Talking about supply and demand in reference to child care only makes sense if you are in the child care business. Unless Google decides to become the Search and Child Care Company, the only reason for them to supply child care is if it supports their business. As people have said, it helps with employee retention and with working hours (if they don't have to drive all over town to drop/pick up kids).

Looking at it like this, the fact that there is a big waiting list suggests that the employees like it, so it works well as a benefit. And if the parents are paying for it, you get happy and productive employees for very little cost--a classic win-win situation.

Therefore the exact wrong response is to make it more expensive and exclusive.

I really should get into management and make more money. They probably have lots of high paid managers with MBAs from exclusive business schools, and they can't figure this one out??
posted by eye of newt at 4:34 PM on July 5, 2008


Back in my day we used to say, and believe in, the simple statement, "Don't feed the troll".

We would often then add, "fucktard".

Make of it what you will.
posted by nyxxxx at 4:38 PM on July 5, 2008


I wrote to Dr. Steve Elvis:
Also, I don't see you as paying for it at any time, because you aren't next in line for the savings per se, because it doesn't change the competitive nature of your job status across the economic board because you can't or don't work for a company that benefits you in this way.
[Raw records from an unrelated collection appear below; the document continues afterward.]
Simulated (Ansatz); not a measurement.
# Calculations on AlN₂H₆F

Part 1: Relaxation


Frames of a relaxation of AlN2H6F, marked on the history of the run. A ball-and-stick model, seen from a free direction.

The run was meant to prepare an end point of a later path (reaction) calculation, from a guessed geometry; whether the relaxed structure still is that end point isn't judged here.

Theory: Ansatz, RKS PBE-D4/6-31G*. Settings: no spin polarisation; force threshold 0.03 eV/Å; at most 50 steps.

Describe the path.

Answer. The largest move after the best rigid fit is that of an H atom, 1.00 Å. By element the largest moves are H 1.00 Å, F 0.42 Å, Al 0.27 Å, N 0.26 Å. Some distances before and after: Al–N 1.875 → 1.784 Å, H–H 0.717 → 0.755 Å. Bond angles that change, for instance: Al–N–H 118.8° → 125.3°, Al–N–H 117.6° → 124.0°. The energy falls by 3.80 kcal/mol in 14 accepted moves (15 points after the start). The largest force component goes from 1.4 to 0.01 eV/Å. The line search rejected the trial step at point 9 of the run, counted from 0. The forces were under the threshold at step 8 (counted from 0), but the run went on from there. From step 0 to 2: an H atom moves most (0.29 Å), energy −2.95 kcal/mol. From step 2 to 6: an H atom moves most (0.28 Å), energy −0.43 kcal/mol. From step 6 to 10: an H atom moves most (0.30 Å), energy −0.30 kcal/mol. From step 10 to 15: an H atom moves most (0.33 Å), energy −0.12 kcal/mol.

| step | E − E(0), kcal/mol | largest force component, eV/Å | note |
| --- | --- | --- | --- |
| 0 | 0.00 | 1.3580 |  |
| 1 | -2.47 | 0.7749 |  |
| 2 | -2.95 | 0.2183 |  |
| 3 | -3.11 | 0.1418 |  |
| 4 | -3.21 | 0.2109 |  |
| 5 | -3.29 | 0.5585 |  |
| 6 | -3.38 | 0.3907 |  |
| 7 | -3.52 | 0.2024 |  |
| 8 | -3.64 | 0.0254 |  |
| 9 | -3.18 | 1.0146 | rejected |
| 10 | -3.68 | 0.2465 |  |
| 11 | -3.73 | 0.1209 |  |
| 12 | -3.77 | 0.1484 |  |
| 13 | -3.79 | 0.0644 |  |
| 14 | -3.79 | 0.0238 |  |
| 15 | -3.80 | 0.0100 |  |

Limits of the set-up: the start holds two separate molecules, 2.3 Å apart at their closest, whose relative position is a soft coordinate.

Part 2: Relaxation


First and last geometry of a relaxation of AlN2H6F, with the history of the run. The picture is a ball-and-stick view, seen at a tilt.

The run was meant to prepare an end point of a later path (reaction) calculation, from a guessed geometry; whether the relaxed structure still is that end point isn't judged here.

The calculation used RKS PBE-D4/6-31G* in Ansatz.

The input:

To make more plain upon request: The money you see as would be going to yourself is non-existent, because your company would use it to cover the loss in benefits formerly used to attract others--in order to keep them. They already have you locked in for less. In other words, you don't have an argument left.
posted by Brian B. at 4:47 PM on July 5, 2008


> Therefore the exact wrong response is to make it more expensive and exclusive. [...] They probably have lots of high paid managers with MBAs from exclusive business schools, and they can't figure this one out??

I thought so, too. However, if we take on premise that they aren't just completely stupid (which is a possibility), it might be that they've determined the cost isn't worth the benefit.

I could think of a few reasons this is the case. Maybe they've determined that the employees whom the company derives the most benefit from providing child-care for, are the employees at the top of the pay spectrum. I.e., it's worth subsidizing a VP's child-care, but not the cafeteria employees'. If we assume, as seems logical, that people who get paid more will be less sensitive to a price hike, raising the prices might make sense.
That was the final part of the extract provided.